Mali: France urges deployment of UN troops
2013-02-07 10:15
New York/Paris - France on Wednesday formally asked the UN
Security Council to consider the deployment of an international peacekeeping
operation in Mali, once the situation on the ground allows French troops to
leave that country.
French Ambassador Gerard Araud said he had requested the
deployment for the first time to the 15-nation council and received assurances
from council members that they would study the proposal.
"French forces won't stay in Mali and there should be a
transition in the coming weeks before 'blue helmets' troops would be deployed,"
Araud said.
The UN is ready to deploy peacekeeping troops in Mali as
soon as the situation stabilizes in the country, which could be "fairly
quickly," Herve Ladsous, under-secretary-general for Peacekeeping
Operations, responded.
With 2 000 soldiers from the UN authorized African-led
International Support Mission to Mali (AFISMA) already on the ground in Mali,
the UN Security Council has yet to make a final decision on the deployment of
peacekeeping troops.
The Malian government will have to make a request, even
though there are "different views" in Bamako about the presence of an
international force in the country, Araud said.
But Ladsous said the fact that there are already AFISMA
troops on the ground shows that the operation would be welcome.
Terrorist centres
The development in New York came as President Francois
Hollande said French forces, which are currently leading operations against
Islamist militants, could start to pull out of the African country in March.
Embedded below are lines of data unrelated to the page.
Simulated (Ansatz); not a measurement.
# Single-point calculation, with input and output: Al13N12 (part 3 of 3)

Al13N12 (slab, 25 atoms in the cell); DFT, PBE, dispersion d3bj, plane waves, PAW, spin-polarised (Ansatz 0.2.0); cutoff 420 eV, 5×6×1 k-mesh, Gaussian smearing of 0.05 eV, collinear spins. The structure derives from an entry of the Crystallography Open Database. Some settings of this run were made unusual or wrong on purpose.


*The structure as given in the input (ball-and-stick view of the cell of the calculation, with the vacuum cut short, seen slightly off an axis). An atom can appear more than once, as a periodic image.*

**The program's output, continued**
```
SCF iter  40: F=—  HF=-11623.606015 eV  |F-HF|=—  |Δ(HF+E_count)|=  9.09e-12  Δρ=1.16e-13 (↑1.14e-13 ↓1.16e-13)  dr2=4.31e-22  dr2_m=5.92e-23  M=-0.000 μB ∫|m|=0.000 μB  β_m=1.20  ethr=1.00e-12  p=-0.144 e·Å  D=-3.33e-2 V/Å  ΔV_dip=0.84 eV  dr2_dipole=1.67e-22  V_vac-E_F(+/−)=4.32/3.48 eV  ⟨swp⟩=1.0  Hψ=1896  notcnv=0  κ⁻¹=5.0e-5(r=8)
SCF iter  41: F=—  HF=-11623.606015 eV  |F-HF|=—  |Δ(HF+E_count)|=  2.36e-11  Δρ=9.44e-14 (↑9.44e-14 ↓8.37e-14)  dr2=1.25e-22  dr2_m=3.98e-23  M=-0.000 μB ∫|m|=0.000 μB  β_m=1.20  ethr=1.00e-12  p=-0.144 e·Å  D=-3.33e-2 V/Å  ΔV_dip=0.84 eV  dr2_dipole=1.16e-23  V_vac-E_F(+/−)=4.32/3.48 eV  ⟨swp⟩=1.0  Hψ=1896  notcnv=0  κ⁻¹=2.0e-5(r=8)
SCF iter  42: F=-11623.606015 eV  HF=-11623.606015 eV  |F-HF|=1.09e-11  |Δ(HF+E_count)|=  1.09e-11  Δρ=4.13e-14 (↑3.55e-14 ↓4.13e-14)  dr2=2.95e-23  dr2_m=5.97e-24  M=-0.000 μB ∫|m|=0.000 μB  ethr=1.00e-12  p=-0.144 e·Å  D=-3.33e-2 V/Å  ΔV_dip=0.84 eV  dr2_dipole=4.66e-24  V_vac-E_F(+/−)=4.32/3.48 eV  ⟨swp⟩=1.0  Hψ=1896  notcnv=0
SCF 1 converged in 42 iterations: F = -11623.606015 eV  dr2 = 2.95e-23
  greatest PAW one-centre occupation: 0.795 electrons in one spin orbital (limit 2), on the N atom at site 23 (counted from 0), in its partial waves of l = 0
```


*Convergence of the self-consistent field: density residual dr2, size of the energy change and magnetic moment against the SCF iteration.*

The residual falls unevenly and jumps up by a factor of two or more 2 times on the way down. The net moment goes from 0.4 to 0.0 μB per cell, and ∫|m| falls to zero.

French forces would progressively hand over to an expected 7
700 African troops and Malian forces but would "continue to act in the
north, where there are still terrorist centres", French Foreign Minister
Laurent Fabius told Metro newspaper.
France began airstrikes against rebels positions in northern
Mali in January, after they began advancing south toward the capital Bamako
from their northern strongholds.
French and Malian forces have driven the rebels out of the
main urban areas they had controlled for nine months, but the insurgents remain
active in the desert hinterland.
On Tuesday, insurgents fired rockets at the outskirts of
Gao, one of three key northern Malian cities where militants were driven out by
French and Malian forces in the last two weeks, French Defence Minister Jean-Yves
Le Drian told Europe 1.
A Malian military official told dpa that French forces would
soon deploy from the ancient city of Timbuktu, which had been liberated last
week, to Gao, in order to boost joint forces there.
Meanwhile, some 1 800 Chadian troops, helped by French
forces, were guarding positions in Kidal, about 350 kilometres north of Gao.
Kidal is currently under the control of the Tuareg
separatist Movement for the Liberation of Azawad (MNLA), a secular group which
has welcomed French intervention.
Minor injuries
According to Malian military sources, the MNLA had started
negotiations with the al-Qaeda-affiliated insurgents to free the seven French
hostages they were suspected to be holding.
"I believe that France wants to use [contacts with the
MNLA] to locate its nationals taken hostage by armed groups," said a
Malian army officer speaking on condition of anonymity.
The French hostages are believed to be held by Islamists in
the mountainous area around Kidal.
Kidal had been under the control of the homegrown insurgent
group Ansar Dine - allied with the jihadist al-Qaeda in the Islamic Maghreb (Aqim)
-since June 2012. The MNLA retook the city last week as France launched
airstrikes on Islamist positions.
Le Drian has said that "several hundred" militants
had been killed since the offensive began on 11 January, mostly in airstrikes.
France lost one helicopter pilot on the first day of
fighting and also had "two or three" minor injuries, he said.